Developing Multilingualism in Urban Contexts: Northern Aspirations in the Global South
Organizers
Christine Anthonissen (Stellenbosch University)
Gilles Baro (University of the Witwatersrand, South Africa)
Presenters
Christine Anthonissen (Stellenbosch University, South Africa)
Gilles Baro (University of the Witwatersrand, Johannesburg, South Africa)
Doris Correa (Universidad de Antioquia, Medellín, Colombia)
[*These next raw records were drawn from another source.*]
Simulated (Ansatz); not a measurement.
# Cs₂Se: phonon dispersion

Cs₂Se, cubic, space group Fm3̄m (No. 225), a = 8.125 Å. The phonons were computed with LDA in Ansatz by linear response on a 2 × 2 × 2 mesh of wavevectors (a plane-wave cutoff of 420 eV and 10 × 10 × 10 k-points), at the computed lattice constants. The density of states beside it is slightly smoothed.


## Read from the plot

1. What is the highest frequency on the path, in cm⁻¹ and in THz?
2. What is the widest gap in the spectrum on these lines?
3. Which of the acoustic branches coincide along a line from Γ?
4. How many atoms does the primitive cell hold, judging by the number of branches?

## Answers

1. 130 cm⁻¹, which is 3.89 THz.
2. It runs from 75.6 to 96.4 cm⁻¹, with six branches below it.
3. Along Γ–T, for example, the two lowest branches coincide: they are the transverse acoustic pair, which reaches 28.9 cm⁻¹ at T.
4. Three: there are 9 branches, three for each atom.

Helena Guerrero (Universidad Distrital “Francisco José de Caldas”, Bogotá, Colombia)
Abstract
Much has recently been written on urban multilingualism, particularly in northern contexts (cf. Extra & Yagmur 2004; Quist & Svendsen 2010; Gorter, Marten & Van Mensel 2012; Caliendo 2018); considerably less, however, has been published on the range, repertoires, social histories, communicative practices or urban infrastructure of multilingual communities in the global south (cf. Emlen 2017; Benson 2018) and, more specifically southern Africa (cf. Stroud and Mpendukana 2009; Bristowe, Oostendorp & Anthonissen 2014; Baro 2017; Iqani and Baro 2017; Bornman, Mosquera & Seti 2018). Considering this imbalance in scholarly interest and the associated effects on knowledge distribution, this panel will report on pertinent aspects of global-southern urban multilingualism in two regions: southern Africa and Colombia in South America. It will attend specifically to different urban ‘contact zones’ where various indigenous and (im-)migrant languages meet, interact, co-exist or clash with former colonial languages. Referring to post-colonial theory, we consider ways in which northern aspirations, often unconsciously, permeate southern personal, professional, and linguistic awareness. The panel will reflect on the interaction of place and language in constructing social identity in southern cities. Attention will also be given to the ways in which discourses of (northern) aspirations are tied to globalised neoliberal politics and how multimodal and embodied multilingual practices are impacted.
Organizers’ Bios
Christine Anthonissen is emeritus professor in sociolinguistics and applied linguistics at Stellenbosch University, South Africa. Her work is situated in discourse analysis, critical discourse analysis, narrative studies, and ethnographic approaches to multilingualism. Specifically, she relates to the southern African context, having used CDA in analyzing media discourses of the 1980s, and of memories of state violence in the 1990s. More recent work has attended to social aspects of bilingualism and multilingualism, notably discourses of recent African migrants into South Africa and Namibia, also tracing how national language policy relates to language choices in multilingual South Africa, considering how official policy rarely addresses the neglect of African language L1 speakers, particularly in education.
Gilles Baro is a lecturer and researcher in sociolinguistics at the University of the Witwatersrand in Johannesburg, South Africa. His work is located in linguistic and semiotic landscape studies, geosemiotics and multimodality. One of his primary interests is understanding ways in which changing urban settings create, erase or reclaim meaning. He has studied and published on the recent redevelopment of the inner city of Johannesburg and has shared critical views on the strategies used by the private sector to shift the urban discourse away from the city’s apartheid past to one of global “gentrification”, consumption and heritage.